All right, now can we talk about climate change? After a year when the lower 48 states suffered the warmest temperatures, and the second-craziest weather, since record-keeping began?
Apparently not. The climate-change denialists — especially those who manipulate the data in transparently bogus ways to claim that warming has halted or even reversed course — have been silent, as one might expect. Sensible people accept the fact of warming, but many doubt that our dysfunctional political system can respond in any meaningful way.
The thing is, though, that climate change has already put itself on the agenda — not the cause, but the effects. We’re dealing with human-induced warming of the atmosphere. It’s just that we’re doing so in a manner that is reactive, expensive and ultimately ineffectual.
Congress is being asked to approve a total of $60 billion in emergency aid for the states ravaged by Hurricane Sandy. Strictly speaking, it is not possible to say this freakish storm was caused by climate change. But Sandy was the second hurricane to strike the northeastern United States in two years — which, to say the least, exceeds the normal frequency of such events.
And Sandy was part of a pattern. According to the National Oceanic and Atmospheric Administration (NOAA), 2012 was “the second most extreme year on record,” with 11 weather-related disasters including hurricanes Sandy and Isaac as well as swarms of killer tornadoes across the Great Plains and the Ohio Valley.

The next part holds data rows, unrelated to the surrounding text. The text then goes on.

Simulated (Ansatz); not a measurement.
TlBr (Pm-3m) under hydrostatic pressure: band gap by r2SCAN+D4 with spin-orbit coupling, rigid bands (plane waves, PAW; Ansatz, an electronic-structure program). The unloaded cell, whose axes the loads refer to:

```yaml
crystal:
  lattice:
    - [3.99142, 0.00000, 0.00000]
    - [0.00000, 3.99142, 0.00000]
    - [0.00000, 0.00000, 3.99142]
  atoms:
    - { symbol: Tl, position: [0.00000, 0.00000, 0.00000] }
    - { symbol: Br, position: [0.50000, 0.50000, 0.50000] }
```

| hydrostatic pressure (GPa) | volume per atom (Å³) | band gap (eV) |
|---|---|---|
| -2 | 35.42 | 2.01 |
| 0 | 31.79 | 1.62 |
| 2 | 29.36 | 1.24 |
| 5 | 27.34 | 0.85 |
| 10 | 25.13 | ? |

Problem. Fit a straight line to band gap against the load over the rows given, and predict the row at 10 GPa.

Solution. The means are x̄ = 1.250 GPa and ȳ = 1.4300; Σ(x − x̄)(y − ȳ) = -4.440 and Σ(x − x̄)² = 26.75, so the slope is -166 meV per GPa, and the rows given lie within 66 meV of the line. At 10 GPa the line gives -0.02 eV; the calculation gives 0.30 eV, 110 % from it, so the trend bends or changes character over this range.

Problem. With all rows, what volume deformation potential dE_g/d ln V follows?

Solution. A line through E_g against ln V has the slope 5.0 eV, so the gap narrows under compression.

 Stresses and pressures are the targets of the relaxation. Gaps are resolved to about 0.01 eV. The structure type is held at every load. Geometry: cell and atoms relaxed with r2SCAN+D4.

The year was also exceptionally dry; by July, about 61 percent of the country was experiencing conditions that qualify as “drought.” On a cheery note, the situation was not as bad as the Dust Bowl droughts of the 1930s. Less happily, the lack of rainfall in 2012 exacerbated wildfire activity. “The Waldo Canyon fire near Colorado Springs, Colo., destroyed nearly 350 homes and was the most destructive fire on record for the state,” NOAA reported.
Hurricanes striking where they don’t usually strike, fires burning where they don’t usually burn, drought everywhere — these anomalies begin to add up. Scientists have long told us that one impact of climate change will be increased volatility, and unpredictability, in weather events. This appears to be what we’re getting.
We’re also getting heat. Lots of it.
The average temperature in the contiguous United States for 2012 was 55.3 degrees. That’s 3.2 degrees above the average for the 20th century, according to NOAA, and an astonishing 1 degree higher than 1998, the previous warmest year.
A degree here and a degree there might not sound like much, but these are impressively scary numbers. To put it in context, breaking the record for hottest year by a full degree is like breaking the world record for the long jump not by an inch or two, but by nearly two feet, as Bob Beamon did at the 1968 Olympics. To update the track-and-field metaphor, if all the years were sprinters, 2012 would be Usain Bolt.
In some parts of the world — Alaska, for example — it was a bit cooler than usual. But preliminary indications are that in terms of global temperatures, 2012 fits the overall pattern of a warming world. Of the 10 hottest years on record, all have come since 1998.
The consensus among climate scientists is that this is happening because the concentration of heat-trapping carbon dioxide in the atmosphere is nearly 40 percent greater than at the time of the Industrial Revolution, when humankind began burning fossil fuels on a grand scale.
Most scientists also agree that their predictions were conservative about how fast temperatures would climb, glaciers would melt and sea levels would rise. This may all be happening more quickly and inexorably than anyone thought.
So we’re going to deal with climate change whether we like it or not. We’re going to spend many billions of dollars over the coming years providing disaster relief in the wake of hurricanes and other destructive weather events. If we’re a bit smarter, we’ll spend even more to protect our coastal cities from storm surges of the kind that devastated parts of New York. Investment in barriers and floodwalls will ultimately save both money and lives.
But if we were really smart, we’d be talking about how to mitigate the ultimate damage by weaning ourselves from coal, oil and other energy sources that produce carbon emissions.
We see what looks like disaster looming but don’t even talk about it, because the politics of climate change are inconvenient. Future generations will curse our silence.